The 2015 Emmy nominations were announced yesterday, which means all those billboards scattered around Hollywood proclaiming themselves “for our consideration” have served their purpose—or failed to. The nominating voters have considered, and their choices are, for the most part, unsurprising.

We’ve got Mad Men in its valedictory season. We’ve got Homeland, which was great again this season; and Downton Abbey, which gets my vote for “most improved,”although it’s still silly. (But isn’t that sort of the point?) We’ve got the usual HBO/streaming service gang of suspects: your Game of Thrones, your House of Cards. Network television, operating under a totally different set of constraints, both fiscal and artistic—I’ll save my rant on how premium cable and network should really have two sets of awards for another time—was underrepresented as usual, with new mega-hits like Empire and How To Get Away With Murder receiving acting nods for their starry casts but little else. And the fact that Broad City was not nominated is completely ridiculous.

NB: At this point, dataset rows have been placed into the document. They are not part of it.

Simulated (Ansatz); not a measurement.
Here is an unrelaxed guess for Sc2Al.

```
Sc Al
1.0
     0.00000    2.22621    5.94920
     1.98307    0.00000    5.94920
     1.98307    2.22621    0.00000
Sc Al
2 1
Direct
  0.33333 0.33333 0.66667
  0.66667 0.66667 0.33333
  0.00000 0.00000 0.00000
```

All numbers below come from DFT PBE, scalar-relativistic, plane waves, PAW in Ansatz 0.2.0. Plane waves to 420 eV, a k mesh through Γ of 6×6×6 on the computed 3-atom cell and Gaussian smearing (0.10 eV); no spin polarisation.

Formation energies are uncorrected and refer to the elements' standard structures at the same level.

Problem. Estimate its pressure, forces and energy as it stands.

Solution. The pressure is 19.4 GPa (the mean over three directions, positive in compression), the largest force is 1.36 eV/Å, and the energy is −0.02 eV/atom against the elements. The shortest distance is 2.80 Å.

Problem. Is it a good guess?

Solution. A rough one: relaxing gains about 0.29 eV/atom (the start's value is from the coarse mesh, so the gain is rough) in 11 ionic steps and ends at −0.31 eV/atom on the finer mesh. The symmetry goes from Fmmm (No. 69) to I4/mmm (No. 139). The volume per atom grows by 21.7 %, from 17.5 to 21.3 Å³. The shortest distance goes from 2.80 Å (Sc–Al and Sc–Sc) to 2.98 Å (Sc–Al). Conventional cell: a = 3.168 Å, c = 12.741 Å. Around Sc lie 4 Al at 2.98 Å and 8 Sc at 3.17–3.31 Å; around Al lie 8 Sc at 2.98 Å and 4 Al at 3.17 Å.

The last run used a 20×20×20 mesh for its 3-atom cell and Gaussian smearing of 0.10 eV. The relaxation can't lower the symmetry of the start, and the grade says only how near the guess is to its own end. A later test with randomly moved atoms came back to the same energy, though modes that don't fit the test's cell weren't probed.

But c’est la vie. Let’s focus on what did happen. The Emmys board—and the shows they choose to honor—tend to reflect the zeitgeist in a way that the Oscars, with their hurried flurry of Very Serious Christmas Movies that hardly anyone actually bothers to go see, haven’t in decades. By looking at the nominees for Outstanding Drama Series (arguably the biggest ticket prize of the night), it’s fascinating to me how many of their current seasons revolved around the question of faith: House of Cards, as dismal and cynical as ever, explores a world in which the question of belief in something larger than the self is impossible; Game of Thrones, with its High Sparrow subplot, in which a gang of empowered religious fanatics burn, whip, and murder their way through King’s Landing; and Homeland, forever enmeshed in the once again horrifying world of Islamist terrorism (what’s terrible for Syria is great for television; I hate to say it but it’s true). These are all tales of faith gone wrong.

Yet the darkness of these shows feels like an old hat. They’re sophomorically sterile compared with the newer, warmer winds of television, in which better, freer, more communitarian instinct prevails. For example, Downton Abbey imagined a wholly fictional past in which a Jewish man would be welcomed wholeheartedly into a 1920’s aristocratic British family, who themselves seem to have suffered little social repercussion for their own Jew(ish) background. Even Don Draper, Mad Men‘s ultimate loner, went on a journey of spiritual discovery at an Esalen-like retreat, where he meditated himself into the Zen state required to write the most famous jingle of all time.

However, the ultimate faith-based transformation of the year came from the drama series debutante Orange Is the New Black. What started as a gag—raucous inmate Black Cindy decides to convert to Judaism in order to access the kosher priosn meals, which include a particularly delicious side of broccoli forbidden to Gentiles—turns into a genuine, and deeply moving spiritual journey. Adrienne C. Moore’s gorgeous profession of faith to a visiting rabbi, her realization that in Judaism, she has finally found her people, her right to question, her true identity, was the most tear-jerking moment of television this year for me, and when she completes her ecstatic yet deeply conversion in the makeshift mikvah of the lake just outside the gate of Litchfield Prison, I couldn’t help but feel that I was witnessing a gradual, but unmistakable transformation in the landscape of prestige television.

The stern, patriarchal anti-heros of the past have had their day. And finally, warm and complex Jewish matriarchs—the Black Cindys, the Maura Pfeffermans, and yes, even the Cora Granthams—are taking over the small screen. Dog-eat-dog has turned into we’re-all-in-this together.  The small screen was a kinder, gentler place this year. Let’s hope it carries over to the larger world beyond.